Say Cheese

School Picture Day always promised greatness. You’d comb your hair, wear the shirt your mom swore was “nice,” and hope the photographer caught your good side. Instead, you got immortalized with a crooked smile, a zit glowing like a supernova, and a background that looked like the inside of a laser tag arena. And somewhere in the archives, that photo still exists.

Nachos know the feeling. They spend all morning getting ready — guac carefully dabbed into place, sour cream smoothed into perfect highlights, jalapeños arranged like accessories that scream “effortless.” They practice their best angles, making sure no chip sticks out weirdly or looks too greasy. But when the big moment comes and the camera flashes, it all falls apart.

The cheese sweats under the lights, salsa runs exactly where it shouldn’t, and one rogue chip manages to glare at the lens like it knows this is going to haunt it forever. The proof arrives weeks later: a glossy 8x10 of nachos that look less “photogenic” and more “mugshot.”

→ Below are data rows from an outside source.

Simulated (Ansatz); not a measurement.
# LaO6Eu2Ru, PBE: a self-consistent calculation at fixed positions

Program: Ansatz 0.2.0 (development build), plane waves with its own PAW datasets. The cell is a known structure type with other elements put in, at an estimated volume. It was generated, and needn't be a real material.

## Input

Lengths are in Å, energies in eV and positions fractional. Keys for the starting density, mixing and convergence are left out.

The nachos stare at their own picture and wince. The guac looks off-color, the sour cream blotched, the cheese stretched in ways that don’t flatter anyone. They wonder if maybe they should have tilted their chips differently, or smiled with less salsa. But the damage is done. That photo gets handed out, stuck in lockers, tucked into wallets — and every time it shows up, the nachos wish they could crawl back under the tray liner.

Because Picture Day isn’t about capturing perfection. It’s about cementing awkwardness forever. And in that sense, nachos nailed it.